Variances from the provisions of a zoning ordinance are perhaps the best known land use planning technique from the standpoint of the general public. They are, also, to both the general public and the bar, the most mis-understood zoning technique utilized today.
The Tennessee statute which governs the issuance of variances is Tenn. Code Ann. § 13-7-207(3). It makes plain that the only reason to grant a variance is because there is some exceptional physical feature of the property which justifies a relaxation of the zoning regulations applicable to that property. The idea is to demonstrate that the applicant's property is burdened by an exceptional feature not common to other properties in the surrounding vicinity.
Let's take a look at a short outline of the statutory requirements: The best place to start is the statute. Tenn.Code Ann. § 13-7-207(3) gives the Board of Appeals the power to grant variances. The following outline is a quick look at the complicated nature of obtaining a variance here in Tennessee. The board has the power to:
1. Authorize 2. upon an appeal 3. a variance 4. where by reason of exceptional a. narrowness b. shallowness c. shape (the time of the enactment of the zoning regulations) d. topographic conditions, or e. other extraordinary and exceptional situation or condition 5. the strict application of the ordinance would 6. result in a. peculiar and exceptional practical difficulties or b. exceptional or undue hardship upon 7. the owner 8. so as to relieve such difficulties or hardship; 9. provided that such relief may be granted [negative criteria] a. without substantial detriment to the public good b. without substantially impairing i. the intent and purpose of the zone plan ii. and zoning ordinance.
Item #6 is the so-called hardship clause. Notice that, contrary to the thinking of many, the applicant need not only demonstrate a hardship, but a hardship caused by some exceptional feature of the property itself. Something like a steep topographic break, a sink-hole, a small stream running at a unusual location, or something of the like would probably do. These things are, however, the exception and not the rule, so that not every application for a variance should be granted.
The Metropolitan Zoning Ordinance (MetZo) has these requirements for variances:
§ 17.40.370 Review standards.
In accordance with Tennessee Code Annotated Section 13-7-207, the board shall not grant a variance without an affirmative finding of fact on each of the following standards based on evidence presented by the applicant.
A. Physical Characteristics of the Property. The exceptional narrowness, shallowness or shape of a specific piece of property, exceptional topographic condition, or other extraordinary and exceptional condition of such property would result in peculiar and exceptional practical difficulties to, or exceptional or undue hardship upon the owner of such property upon the strict application of any regulation enacted by the ordinance codified in this title.

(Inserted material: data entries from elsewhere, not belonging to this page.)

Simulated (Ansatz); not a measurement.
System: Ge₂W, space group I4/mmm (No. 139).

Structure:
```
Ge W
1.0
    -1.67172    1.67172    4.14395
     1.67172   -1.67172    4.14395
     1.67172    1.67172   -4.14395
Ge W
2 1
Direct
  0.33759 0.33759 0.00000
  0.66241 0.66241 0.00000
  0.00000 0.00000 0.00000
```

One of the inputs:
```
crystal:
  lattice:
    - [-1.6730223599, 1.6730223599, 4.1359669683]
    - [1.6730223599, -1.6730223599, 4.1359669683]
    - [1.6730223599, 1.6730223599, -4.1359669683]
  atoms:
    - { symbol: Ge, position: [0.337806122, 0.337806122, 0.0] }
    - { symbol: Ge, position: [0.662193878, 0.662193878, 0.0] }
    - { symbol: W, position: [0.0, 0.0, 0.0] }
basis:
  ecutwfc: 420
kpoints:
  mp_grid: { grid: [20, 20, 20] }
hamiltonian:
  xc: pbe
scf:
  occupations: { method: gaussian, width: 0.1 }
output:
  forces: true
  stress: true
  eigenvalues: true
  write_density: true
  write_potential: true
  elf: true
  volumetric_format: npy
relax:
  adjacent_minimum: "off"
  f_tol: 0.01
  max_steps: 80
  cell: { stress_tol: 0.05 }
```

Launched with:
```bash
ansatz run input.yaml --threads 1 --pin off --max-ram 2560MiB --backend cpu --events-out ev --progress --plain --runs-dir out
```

B. Unique Characteristics. The specific conditions cited are unique to the subject property and generally not prevalent to other properties in the general area.
C. Hardship Not Self-Imposed. The alleged difficulty or hardship has not been created by the previous actions of any person having an interest in the property after the effective date of the ordinance codified in this title.
D. Financial Gain Not Only Basis. Financial gain is not the sole basis for granting the variance.
E. No Injury to Neighboring Property. The granting of the variance will not be injurious to other property or improvements in the area, impair an adequate supply of light and air to adjacent property, or substantially diminish or impair property values within the area.
F. No Harm to Public Welfare. The granting of the variance will not be detrimental to the public welfare and will not substantially impair the intent and purpose of this zoning code.
G. Integrity of Master Development Plan. The granting of the variance will not compromise the design integrity or functional operation of activities or facilities within an approved planned unit development. (Ord. 96-555 §§ 10.8(E), 1997)An applicant for a variance from the Metro Board of Zoning Appeals, or for that matter, any local board of zoning appeals, must make sure that all the conditions for a variance, both state and local, are met. There is a strong legal argument that the local zoning ordinance may neither add to nor subtract from the legal requirements set by the state enabling legislation. But this esoteric legal argument, while probably correct, would most likely fall on the deaf ears of any local board (and its attorney), and rather than risk a denial, it is best to simply show how all conditions, state and local, are met, rather than argue over this arcane point of law.
Be aware also, that if all the properties in the vicinity suffer the same diability, then a variance is not really appropriate. If many properties are affected, then a zone change should be considered so that everyone similarly situated would get the same relief. If a variance is granted to only one of the affected property owners, then s/he has obtained a special privilege to use his/her property in a way no one else in the same community can, even though they all suffer from the same hardship. This obviously has some unfair elements to it.
Another important consideration is that the variance may not be detrimental to the public interest. The applicant has the burden of proving this "negative criterion." Proving a negative is always difficult to do; it is hard sometimes even to know where to begin.
There are certain things which generally do not support the issuance of a variance. For example, the fact that it will cost the owner more money to develop the property consistent with the zoning law is not a legal basis upon which to grant a variance. It may be considered if the Board of Zoning Appeals considers that the factual predicate of a unique physical condition of the property has been met. Another basis not generally accepted on its own, is the fact that the property will be better looking or more aesthetically pleasing in some way as a result of the development. It may be considered, but it is not sufficient on its own. Personal hardships, such as the need to have the applicant's mother live on the property is not a good reason to relax the provisions of the ordinance. The existence of non-conforming uses or the proximity of another zoning district where the variance might not be needed is, likewise, immaterial.
Perhaps the best example of an appropriately granted variance is in the case Jacksonian Foundation v Walgreens and the Metro Board of Zoning Appeals (Davidson County Docket 98C-1755). In that case, the unusual shallowness of property restricted severely the size of the building envelope. As a result, the Zoning Board granted the variance and its conclusion was upheld on appeal.
The most important case on variances in Tennessee is McClurkan v. Metro Board of Zoning Appeals, 565 SW 2d 495 (Tenn. Ct. App. 1977).